SAN FRANCISCO — Parler, the social network that drew millions of Trump supporters before disappearing from the internet, is back online a month after Amazon and other tech giants cut off the company for hosting calls for violence around the time of the Capitol riot.
Getting iced out by the tech giants turned Parler into a cause celebre for conservatives who complained they were being censored, as well as a test case for the openness of the internet. It was unclear if the social network, which had positioned itself as a free speech and lightly moderated site, could survive after it had been blacklisted by the biggest tech companies.
For weeks, it appeared the answer was no. But on Monday, for the first time since Jan. 10, typing parler.com into a web browser returned a page to log into the social network — a move that had required weeks of work by the small company and that had led to the departure of its chief executive.
Parler executives did not immediately respond to requests for comment on Monday.
It was unclear how Parler had figured out how to host its site on computer servers, the central technology underpinning any website. Many of the large web-hosting firms had previously rejected it. For other services required to run a large website, Parler relied on help from a Russian firm that once worked for the Russian government and a Seattle firm that once supported a neo-Nazi site.
Parler’s return appeared to be a victory for small companies that challenge the dominance of Big Tech. The company had sought to make its plight about the power of companies like Amazon, which stopped hosting Parler’s website on its computer servers, and Apple and Google, which removed Parler’s mobile app from their app stores.
Parler had become a hub for right-wing conversation over the past year, as millions of people on the far right had flocked to the platform over what they perceived as censorship of conservative voices by Facebook, Twitter and Google. Much of the content on Parler was benign, but for months ahead of the Jan. 6 Capitol riot, the site also hosted calls for violence, hate speech and misinformation.
Days after the riot, Amazon, Apple and Google said they had cut off Parler because it showed that it could not consistently enforce its own rules against posts that incited violence. Apple and Google have said they would allow Parler’s app to return if the company could prove it could effectively police its social network.

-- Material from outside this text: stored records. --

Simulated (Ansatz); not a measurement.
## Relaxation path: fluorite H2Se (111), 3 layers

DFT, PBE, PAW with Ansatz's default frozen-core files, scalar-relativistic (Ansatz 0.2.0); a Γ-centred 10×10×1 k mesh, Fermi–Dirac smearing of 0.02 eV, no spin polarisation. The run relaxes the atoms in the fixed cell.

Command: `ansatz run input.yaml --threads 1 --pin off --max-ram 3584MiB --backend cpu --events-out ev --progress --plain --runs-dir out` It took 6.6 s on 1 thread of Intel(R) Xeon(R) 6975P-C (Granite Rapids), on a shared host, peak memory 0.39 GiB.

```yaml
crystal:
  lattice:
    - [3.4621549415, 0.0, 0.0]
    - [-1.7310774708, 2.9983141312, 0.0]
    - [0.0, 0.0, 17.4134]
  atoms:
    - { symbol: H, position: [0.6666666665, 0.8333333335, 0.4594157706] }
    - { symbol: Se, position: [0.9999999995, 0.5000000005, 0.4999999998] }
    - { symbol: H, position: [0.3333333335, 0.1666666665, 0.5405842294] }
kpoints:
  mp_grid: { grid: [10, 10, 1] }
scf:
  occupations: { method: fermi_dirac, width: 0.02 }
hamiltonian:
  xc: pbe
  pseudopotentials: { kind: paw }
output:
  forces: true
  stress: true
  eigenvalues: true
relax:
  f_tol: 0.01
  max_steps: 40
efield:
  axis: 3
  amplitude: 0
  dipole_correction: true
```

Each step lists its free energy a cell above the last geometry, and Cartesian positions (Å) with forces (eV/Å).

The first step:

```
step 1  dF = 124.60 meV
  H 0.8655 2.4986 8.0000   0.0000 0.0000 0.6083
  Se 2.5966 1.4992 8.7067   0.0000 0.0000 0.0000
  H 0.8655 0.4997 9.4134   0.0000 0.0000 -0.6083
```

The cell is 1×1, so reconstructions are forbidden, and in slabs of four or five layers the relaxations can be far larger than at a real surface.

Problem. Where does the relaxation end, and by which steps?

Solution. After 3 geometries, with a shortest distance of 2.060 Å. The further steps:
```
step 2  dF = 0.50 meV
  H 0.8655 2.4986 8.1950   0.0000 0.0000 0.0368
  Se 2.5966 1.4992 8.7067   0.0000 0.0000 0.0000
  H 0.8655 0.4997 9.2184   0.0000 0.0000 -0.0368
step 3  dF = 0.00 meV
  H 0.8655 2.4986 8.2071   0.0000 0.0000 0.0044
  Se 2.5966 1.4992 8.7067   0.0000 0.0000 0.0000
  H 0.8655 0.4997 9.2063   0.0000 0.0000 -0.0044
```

After Amazon booted Parler from its web-hosting service, Parler sued it, accusing it of antitrust violations and breaking its contract. A federal judge said last month that Amazon‘s contract allowed it to terminate service and declined to force the company to keep hosting Parler, as the start-up had requested.
Parler had more than 15 million users when it went offline and was one of the fastest growing apps in the United States. It is largely financed by Rebekah Mercer, one of the Republican Party’s biggest benefactors.
John Matze, Parler’s co-founder and chief executive, said earlier this month that Ms. Mercer had effectively fired him over disagreements on how to run the site. Ms. Mercer has hired Mark Meckler, a leading voice in the Tea Party movement, to run Parler.